I picked my nephew up from school & I asked him “how was school?” This boy gonna say “Why you ask me that everytime you see me, you never went to school?”
Eating vegetables is how to achieve inner peas.
[on the way home]
Me: I have some tea to share with you
13, looking super confused: can, can I have it?
Me: no, tea as in like gossip
13: what, what brand is that?
Cashier: the receipt is in the bag
Me: you too
The designer of the expanding universe, deviser of quantum theory and relativity – he’s really interested in who you sleep with. Sinner.
Me: Jesus, are these… are these claw marks in the sand?
Jesus: I put you on the back of an emu lololololol
My parents kept me humble by having 6 kids and regularly forgetting my name
What did the little champagne bottle call his father?
Pop!
A show I auditioned for premieres tonight so we should be filming my scenes any minute now.

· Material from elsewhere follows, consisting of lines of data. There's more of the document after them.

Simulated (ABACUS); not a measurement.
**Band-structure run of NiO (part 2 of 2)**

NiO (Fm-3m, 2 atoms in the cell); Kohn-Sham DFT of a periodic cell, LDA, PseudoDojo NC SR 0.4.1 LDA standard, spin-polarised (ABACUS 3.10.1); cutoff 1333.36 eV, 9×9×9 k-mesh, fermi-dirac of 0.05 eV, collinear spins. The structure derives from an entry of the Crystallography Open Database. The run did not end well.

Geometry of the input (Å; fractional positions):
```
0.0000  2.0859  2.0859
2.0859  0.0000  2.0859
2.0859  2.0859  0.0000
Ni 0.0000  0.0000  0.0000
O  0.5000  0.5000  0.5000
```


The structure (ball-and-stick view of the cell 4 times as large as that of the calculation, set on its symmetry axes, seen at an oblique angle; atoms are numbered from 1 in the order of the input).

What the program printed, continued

Age 10: I want to be a baseball player
Age 20: I want to be a writer
Age 30: I want to be happy
Age 40: I want my toilet to flush
Anyone else notice your clothes only get caught on door handles when you are already angry or annoyed???
DO YOU WANT ME TO RAP?
I WILL RAP!– how I threaten my kids
From now on non fiction and fiction books shall be referred to as Fo Reals and Not Fo Reals. Pls pass along,
Mom: Help! Is anyone here a doctor?
Vet: I treat horses but maybe i can help
M: My son broke his leg!
V: Ok hang on. My rifle’s in the truck
It’s curious how kids are always *really* hungry right before dinner and right after dinner, but never during actual dinner.
Social distancing requires a good supply of air horns.
Me: [buys six boxes of Girl Scout Cookies outside store]
[Later]
Me [walking into house]: Hey I bought a box of Girl Scout cookies.
“We’ve been doing this for years, I simply can’t be bothered thinking up another long scientific name. Drink?” – people who named the fly.
ADAM: oh look the McRib is back
EVE: stop calling me that
Mission Control: Stand by for launch in 5-4-3
Astronaut: WE’RE NOT READY YET
MC: Why?
Me: [in background] No way man seatbelts are for nerds
Exercised.
Burned 94 calories.
Exercise made me hungry.
Ate 940 calories.
[AA meeting]
Me: Hi, I’m Guy and I’m the Antichrist
Him: Er, did you mean you’re an alcoholic?
M: *eyes glowing red* Yes, sorry. That was just the tequila talking…
Found a box of photos in the closet, one of which was me sitting on Santa’s lap. Hard to believe that was over six months ago.